Campbell insisted I try the machine. Ordinarily, I would have refused, since I lack any desire at all to lend myself to such folly. On this occasion, though, I was delivering a manuscript on which thousands of dollars would rest on Campbell’s decision and, frankly, since the dianetics thing, I no longer trusted the rigidity and integrity of his judgment.
So I agreed to play. Naturally, no matter how I turned the dial I felt no change in the feel of the plate; there was no onset of stickiness and I certainly wasn’t going to lie to Campbell and say there was so that he could then use me as evidence of the working of the Hieronymus machine.
So I twisted and stroked, and stroked and twisted, while my fingers grew sweaty with anxiety and began to slip more easily along the plate.
“Mr. Campbell,” I said, hesitantly, but truthfully, “the plate feels slippery.”
“Aha,” said Campbell, triumphantly, as he carefully took the reading. “Negative stickiness!”
And that’s how great nonsense discoveries are made.

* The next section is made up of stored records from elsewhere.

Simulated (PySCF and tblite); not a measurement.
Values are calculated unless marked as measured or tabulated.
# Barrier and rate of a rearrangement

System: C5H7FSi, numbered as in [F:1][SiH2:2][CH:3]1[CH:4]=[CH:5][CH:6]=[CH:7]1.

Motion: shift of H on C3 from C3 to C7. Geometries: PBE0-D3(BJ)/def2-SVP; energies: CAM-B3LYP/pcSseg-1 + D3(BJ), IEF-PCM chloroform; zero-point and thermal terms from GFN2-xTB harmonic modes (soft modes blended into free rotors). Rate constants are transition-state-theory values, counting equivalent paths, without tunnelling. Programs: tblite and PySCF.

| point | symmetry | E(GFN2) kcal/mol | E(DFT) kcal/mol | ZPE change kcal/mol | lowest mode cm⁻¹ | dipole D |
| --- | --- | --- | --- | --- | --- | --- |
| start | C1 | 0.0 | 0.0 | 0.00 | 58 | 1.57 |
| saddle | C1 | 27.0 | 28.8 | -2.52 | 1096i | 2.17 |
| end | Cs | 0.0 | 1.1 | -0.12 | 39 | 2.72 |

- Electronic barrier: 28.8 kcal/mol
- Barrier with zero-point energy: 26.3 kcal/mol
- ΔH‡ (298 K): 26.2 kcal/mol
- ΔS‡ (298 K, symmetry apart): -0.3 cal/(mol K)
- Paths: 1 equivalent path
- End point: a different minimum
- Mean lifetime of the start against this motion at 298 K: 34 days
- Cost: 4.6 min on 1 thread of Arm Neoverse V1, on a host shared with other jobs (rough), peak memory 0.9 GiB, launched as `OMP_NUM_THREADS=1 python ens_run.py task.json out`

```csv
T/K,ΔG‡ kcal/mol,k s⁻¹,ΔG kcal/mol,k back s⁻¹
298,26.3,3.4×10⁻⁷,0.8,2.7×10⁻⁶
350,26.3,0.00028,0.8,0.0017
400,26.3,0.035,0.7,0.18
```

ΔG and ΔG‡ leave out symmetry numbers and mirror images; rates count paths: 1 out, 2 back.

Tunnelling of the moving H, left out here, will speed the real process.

Yet I might have saved myself the trouble if I were trying to use my compliance to sell him the novel, for he read through it that day and when I returned the next, he rejected it. I was quite dismayed, but after we talked it over, ways of revising it to meet Campbell’s objections were devised.
That was a relief, for I wanted it in Astounding, even though it was the sequel to The Caves of Steel, which had appeared in Galaxy. It seemed to me that I ought to alternate serials between Gold and Campbell.
I also gave Campbell another gag article, “Paté de Foie Gras,” a mock-serious study of a goose that laid golden eggs, which I thought was much cleverer than my thiotimoline articles. Campbell took the new article without trouble.
On that occasion, too, I picked up an unusually large check from Marty Greenberg: one for $750.
5
I attended the student-faculty show on April 7, 1956. I did that every year and I routinely gave a talk as part of the festivities—a funny talk, naturally.
I had become quite used to doing this, since I always talked at any science-fiction gatherings I attended—not just the national conventions, but small local gatherings, too.
Generally, I had no trouble. Once in a rare while, though, I did poorly, and this was one of those rare whiles. According to my diary, “My own bit at the show, by the way, was a flop, but total. Hostile audience.”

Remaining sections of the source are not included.